Hacker Newsnew | past | comments | ask | show | jobs | submitlogin
Prototype PHP interpreter using the PyPy toolchain - Hippy VM (morepypy.blogspot.com)
157 points by kingkilr on July 13, 2012 | hide | past | favorite | 68 comments


There is also another project named HappyJIT doing much of what is described there. The corresponding paper was presented at last year's Dynamic Languages Symposium [http://dl.acm.org/citation.cfm?id=2047854]

It would be nice if there were comparable benchmark results available, or a discussion of what is different between both approaches/implementations.

EDIT: bb link didn't work, replaced it with ACM portal link.


indeed, the happyjit is not included here in the comparison. I've read the paper (which I of course cannot access via ACM) and their benchmark results were not that good.

They were using an old version of PyPy and did not use some of the advanced features of the JIT generator.


As one of the authors of Happy, your post got me very interested. We wrote the paper over a year ago, we used a version of PyPy from back then. It's possible that we get a bigger speedup with a newer PyPy.

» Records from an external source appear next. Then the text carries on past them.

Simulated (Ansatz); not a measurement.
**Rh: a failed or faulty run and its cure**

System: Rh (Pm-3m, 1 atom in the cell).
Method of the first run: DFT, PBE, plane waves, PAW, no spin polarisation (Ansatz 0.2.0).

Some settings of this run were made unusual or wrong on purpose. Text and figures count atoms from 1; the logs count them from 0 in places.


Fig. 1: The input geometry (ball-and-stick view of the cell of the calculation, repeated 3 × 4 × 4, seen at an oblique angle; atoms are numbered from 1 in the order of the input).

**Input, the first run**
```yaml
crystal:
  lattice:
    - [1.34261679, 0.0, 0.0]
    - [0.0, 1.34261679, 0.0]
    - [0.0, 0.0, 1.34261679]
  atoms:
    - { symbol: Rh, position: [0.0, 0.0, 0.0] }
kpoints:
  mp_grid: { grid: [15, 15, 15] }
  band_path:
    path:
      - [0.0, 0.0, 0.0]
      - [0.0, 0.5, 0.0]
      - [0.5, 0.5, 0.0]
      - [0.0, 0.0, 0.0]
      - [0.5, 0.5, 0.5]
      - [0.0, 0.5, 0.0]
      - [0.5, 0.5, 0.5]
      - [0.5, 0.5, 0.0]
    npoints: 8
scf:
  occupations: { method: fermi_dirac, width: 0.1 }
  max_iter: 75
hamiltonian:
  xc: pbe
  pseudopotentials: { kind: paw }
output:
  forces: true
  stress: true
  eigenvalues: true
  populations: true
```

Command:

It's interesting that you mention the advanced features. I looked at Hippy and the most interesting JIT feature Hippy uses is _virtualizable2_, which virtualizes all function locals and unboxes them. We tried using it ourselves, but it forces each function to have a static list of variables and no dynamic variable accesses (like $$x). It looks like Hippy falls back to the regular implementation for dynamic variable accesses, where the entire list is stored in a dictionary. Now I'm wondering how much this happens in real-world code, we assumed it does happen enough times.

Also, I'm working on posting a publicly-available version of the paper. I'll post a link when I do that.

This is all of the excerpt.